I have a particular fondness for doing all kinds of puzzles, so there was a part of me that was pretty pleased when my doctor told me it was perfectly all right to not only continue doing what I had been doing, but to do even more. “Keep your mind active,” he said. “Reading, puzzles, learning new things – they all help.” Kind of like a prescription for puzzling – not bad.

So naturally, I began to look around for what else was available puzzle-wise. In the course of my research, I happened upon one entitled “Spot the Difference,” and I immediately remembered how much I enjoyed doing these when I was a kid. (If you ever read Highlights magazine, you’ll remember them also.) So, I decided to try it; after all, I wasn’t half bad at them when I was 10, and now that I was an adult – easy peasy.

Except that my first attempt was, shall we say, abysmal. Out of the 10 differences you were supposed to find, the first three were not difficult. Four was a little more challenging, and from five on I was eying the “Help” button more and more often. By seven, I finally pressed it because I didn’t care if it would affect my score. I simply couldn’t see any more differences without it.

Turns out, my powers of observation weren’t quite as sharp as I thought they were. Though as time went on, I became better at seeing what was actually in front of me, it made me wonder what else I was missing. I recalled the words from the Gospel of Matthew, “They look and look but do not see” (Mt 13:14) and wondered if that could possibly apply to me. Am I, for instance, truly seeing all the ways that God has blessed and continues to bless me each day? Or is a lot of it getting lost in the unrelenting inundation of bad news that surrounds us all? Can I spot the difference between the Good News and what is presented to us as just plain old news?

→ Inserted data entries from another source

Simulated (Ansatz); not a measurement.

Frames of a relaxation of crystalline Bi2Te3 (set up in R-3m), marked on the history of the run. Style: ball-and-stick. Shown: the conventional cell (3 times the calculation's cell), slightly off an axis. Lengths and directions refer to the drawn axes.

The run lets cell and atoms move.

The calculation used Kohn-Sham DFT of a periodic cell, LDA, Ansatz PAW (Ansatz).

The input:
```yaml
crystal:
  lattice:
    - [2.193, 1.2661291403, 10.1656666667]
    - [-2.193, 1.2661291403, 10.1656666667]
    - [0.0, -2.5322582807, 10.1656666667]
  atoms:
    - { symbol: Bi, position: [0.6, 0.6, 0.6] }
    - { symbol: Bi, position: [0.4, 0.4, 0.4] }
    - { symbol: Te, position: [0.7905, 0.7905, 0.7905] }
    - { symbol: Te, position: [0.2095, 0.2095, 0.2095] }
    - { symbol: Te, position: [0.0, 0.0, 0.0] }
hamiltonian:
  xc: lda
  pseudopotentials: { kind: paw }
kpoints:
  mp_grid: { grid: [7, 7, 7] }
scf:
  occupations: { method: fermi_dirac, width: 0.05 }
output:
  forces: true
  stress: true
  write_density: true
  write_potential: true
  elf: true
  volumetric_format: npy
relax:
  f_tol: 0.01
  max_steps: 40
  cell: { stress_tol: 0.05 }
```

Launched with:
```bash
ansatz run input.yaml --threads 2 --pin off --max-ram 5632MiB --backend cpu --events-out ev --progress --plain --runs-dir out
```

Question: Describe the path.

One of the first things I discovered when I went out of my way to become conscious of this is that my life is, quite literally, bursting at the seams with blessings. Once I had my antennae “tuned” so to speak, to pick up their frequency, they showed up everywhere. A lot of them are small reminders from God, like post-it notes left on the bathroom mirror. Some of them I only appreciated in hindsight, and many, many of them I would have missed altogether if I hadn’t made a point of noticing them.

The size of the blessing doesn’t matter; the One sending it your way does. Like Elijah who found God, not in the fire or wind or earthquake, but in a “small, whispering sound,” if we listen closely, we will discover that we are constantly in His embrace. And once we spot that difference, everything else will be blessed.